Monday, May 18, 2020

Book Review: Those Who Forget



Those Who Forget
My Family's Story in Nazi Europe – A Memoir, A History, A Warning
by Geraldine Schwarz


 Scribner 
 Biographies & Memoirs 
Pub Date 22 Sep 2020 



I am reviewing a copy of Those Who Forget through Scribner and Netgalley:


Géraldine Schwartz grandparents were neither heroes or villains during World War 2.  They were simply Mitlaüfer those who followed the current.  After the war ended they wanted to bury the past under the wreckage the third reich left behind.



The first mass deportation of the Jews took place in the region Geraldine’s grandparents lived in October 1940.  When more than 6500 Jews from the southwest of the country were deported to the Gurs camp in the south of France.


After the war Geraldine’s Fathers family never talked about politics and in general discussions at the dinner table were rare.


Geraldine’s Grandparents has thought their past was buried under the wreckage of the third reich until it reared it’s ugly head one morning in January of 1946.  Karl Schwarz found an envelope in the mailbox with a return address that immediately implied bad tidings—Dr. Rebstein-Metzger, Lawyer, Mannheim.



It wasn’t until decades later, while going through  old filing cabinets in Mannheim that Schwartz discovers that in 1938, her paternal grandfather decided to take advantageous Nazi policies and bought a business from a Jewish Family for far less than what it was worth.  She also finds letters from the only survivor of the family her Grandfather had bought the business from, (the rest  had died in Auschwitz).  The letter demanded reparations, but her  Grandfather refused to admit his responsibility.   Géraldine finds herself questioning the past.  She can’t help but question how guilty her grandparents were.  She questions what makes a person complicit?  She investigates the role of her Grandfather on her Mother’s side a policeman in Vichy.

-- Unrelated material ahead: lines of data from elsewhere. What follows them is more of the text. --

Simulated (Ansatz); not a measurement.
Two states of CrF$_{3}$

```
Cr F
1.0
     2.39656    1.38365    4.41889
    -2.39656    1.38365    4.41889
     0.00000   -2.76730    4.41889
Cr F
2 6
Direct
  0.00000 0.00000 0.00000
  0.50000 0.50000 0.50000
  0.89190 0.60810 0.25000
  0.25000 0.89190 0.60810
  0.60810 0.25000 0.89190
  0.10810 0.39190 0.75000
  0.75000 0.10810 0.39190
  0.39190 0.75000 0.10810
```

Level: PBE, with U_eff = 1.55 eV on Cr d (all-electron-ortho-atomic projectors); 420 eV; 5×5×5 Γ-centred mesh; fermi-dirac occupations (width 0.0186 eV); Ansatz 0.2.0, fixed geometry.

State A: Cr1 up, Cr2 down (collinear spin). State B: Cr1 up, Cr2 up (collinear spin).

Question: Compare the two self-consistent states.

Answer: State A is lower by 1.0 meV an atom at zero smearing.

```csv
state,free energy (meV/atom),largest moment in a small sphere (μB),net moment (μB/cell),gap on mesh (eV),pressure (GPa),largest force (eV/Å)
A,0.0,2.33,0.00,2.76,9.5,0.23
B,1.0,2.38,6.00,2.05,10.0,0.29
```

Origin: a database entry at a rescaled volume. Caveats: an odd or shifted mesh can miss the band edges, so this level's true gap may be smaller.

Those Who Forget weaves together the threads of three generations of her family story with Europe’s process of post-war reckoning,   Schwartz explores how millions were seduced by twisted ideology, and overcome by denial over what happened after the war.  And In Germs especially managed to transform collective guilt into democratic responsibility.  In this book She asks: How can nations learn from history? And she observes that countries that avoid confronting the past are especially vulnerable to extremism.



I would recommend Those Who Forget to anyone who has ever posed the question how can we learn from history.


I give Those Who. Forget five out of five stars!


Happy Reading!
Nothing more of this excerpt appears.